Figure 10. Ephemeris match value for 210 KOI-TCE matches with a criterion value less than 1, sorted into descending order. A total of 3599 had an ephemeris match criterion value of 1.0.

Standard image High-resolution image

This means that TPS failed to detect 406 of the KOIs in this set. Figure 11 shows the distribution of KOI depth, KOI S/N, and KOI period (as given in the table at the NASA Exoplanet Archive). The majority of these missed KOIs are low S/N events skewed toward long period. A concerted effort is underway to tune the vetoes previously discussed, which should result in the recovery of these KOIs.

Figure 11.

Figure 11. Parameter distribution of KOIs that were not detected. Note the use of logarithmic horizontal axes.
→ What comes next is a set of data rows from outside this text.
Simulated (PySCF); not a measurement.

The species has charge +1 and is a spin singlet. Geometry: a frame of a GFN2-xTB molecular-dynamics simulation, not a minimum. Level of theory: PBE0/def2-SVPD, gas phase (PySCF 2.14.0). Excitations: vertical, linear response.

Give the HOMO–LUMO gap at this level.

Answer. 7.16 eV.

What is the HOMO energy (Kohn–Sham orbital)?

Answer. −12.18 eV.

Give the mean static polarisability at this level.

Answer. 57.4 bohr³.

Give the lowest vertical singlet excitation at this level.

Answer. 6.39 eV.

Standard image High-resolution image

On the 3196 targets with KOIs in this set, there were 280 TCEs that did not match with a KOI (in this set). Figure 12 shows the distribution of MES and period of the TCEs. These are primarily low MES events skewed toward short period. Expanding the set of KOIs to include every KOI (no matter what the disposition) shows that 51 of the 280 match a KOI labeled as a false positive or a KOI that has not yet been dispositioned. This leaves a total of 229 TCEs that do not match a KOI on the 3196 targets. Note that some of these new TCE's may actually have been found in previous runs but were excluded from becoming KOIs by the TCERT process. No effort has been made to trim those out since this is a new data set and a fresh look should be taken at them by TCERT. These new TCE's (along with all the other TCEs) will be vetted by TCERT soon for dispositioning. Some of them may become new KOIs. These 229 new TCEs will be briefly analyzed below in Section 4.

Figure 12.

Figure 12. Distribution of TCE MES and periods plotted logarithmically for 280 unmatched TCEs.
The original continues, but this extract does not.